The role of social media in fueling teen depression, anxiety, and even suicide has been all over the headlines recently, and parents have even implicated specific platforms in their children’s deaths, such as this father who blames Instagram for his daughter’s suicide. In reality, though, the link isn’t so simple. Yes, technology has reached peak levels of saturation in the lives of youth today, but it’s also changed their lives in other ways that could be responsible for their distress.

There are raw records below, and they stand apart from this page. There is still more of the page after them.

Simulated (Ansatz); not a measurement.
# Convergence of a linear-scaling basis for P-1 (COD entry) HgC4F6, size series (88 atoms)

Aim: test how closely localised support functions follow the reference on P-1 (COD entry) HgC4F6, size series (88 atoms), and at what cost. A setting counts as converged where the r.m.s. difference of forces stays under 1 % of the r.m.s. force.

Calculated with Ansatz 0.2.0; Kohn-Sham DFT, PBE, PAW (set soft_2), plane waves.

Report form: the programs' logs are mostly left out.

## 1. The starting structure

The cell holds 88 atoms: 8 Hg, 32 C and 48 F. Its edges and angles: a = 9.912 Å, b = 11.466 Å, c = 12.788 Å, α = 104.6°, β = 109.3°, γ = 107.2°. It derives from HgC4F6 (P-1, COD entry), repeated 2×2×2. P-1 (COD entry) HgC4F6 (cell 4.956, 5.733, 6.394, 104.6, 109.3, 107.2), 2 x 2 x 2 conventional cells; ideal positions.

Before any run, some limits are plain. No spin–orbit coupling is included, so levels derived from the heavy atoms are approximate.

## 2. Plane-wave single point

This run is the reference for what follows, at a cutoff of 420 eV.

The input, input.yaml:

With such serious issues at stake, how do we address this current crisis among teens? In a somewhat ironic twist, many solutions involve added device interventions. With the right combination of apps and controls, many suggest, teens could develop healthier habits.
How Teens Connect
One of the biggest challenges when it comes to pulling teens away from social media is that their basic self-perception makes them resistant. In a Pew survey of 13 to 17 year olds, 81% said that social media made them feel more connected to their friends – not the alienation that parents and professionals suggest these platforms cause. Unfortunately, this is a self-fueling problem. Teens consider social media vital to their relationships, but it simultaneously can damage self-esteem and fuel loneliness in a more material sense.
Focus On Face-To-Face
If teens are going to insist on using their devices – and parents of teens know how hard it is to manage their screen time habits – then solutions need to be routed through these devices, and one new app thinks it’s solved the problem. Mappen shows teens where their friends are and what they’re doing to encourage them to interact face to face. Maybe a friend is at their favorite cafe or in the park. If teens know where their friends are and see that they’re out having fun, they’re more inclined to go out and join them.
So what’s to keep teens from just messaging each other from different locations, as they’re so prone to doing? The idea behind Mappen is that teens are lonely and do crave social connection, but that they don’t know how to initiate it. Mappen acts as an automatic invitation in an age of social anxiety.
Turning To Tech Savvy
While tools like Mappen could be a powerful counter to teen loneliness, parents have a range of ideas regarding how they could leverage their teens’ tech savvy to reduce negative tech interactions. Trained to research topics online by virtue of the environment they’ve grown up in, mother Natasha Vianna suggests making children research apps they want to download. This means that young people will encounter the potential problems and pitfalls of a tool before they have access to it. Forewarned is forearmed, as the saying goes. And in some cases, disinterest in doing the groundwork may reveal to teens their true priorities; is having this app important enough that they’re willing to commit time to learning about it.?
Ultimately, app use is largely about keeping up with peers as opposed to real connection, when what they really need are more opportunities to engage with their friends face-to-face. Still, telling teens what’s good for them is the fastest way to drive them away from a behavior, so set that aside. Stopping screen addiction starts with strategic discouragement and extends to creating better, more meaningful ways for them to connect with peers. Their devices may go everywhere with them, but our teens shouldn’t view phones as an extension of themselves.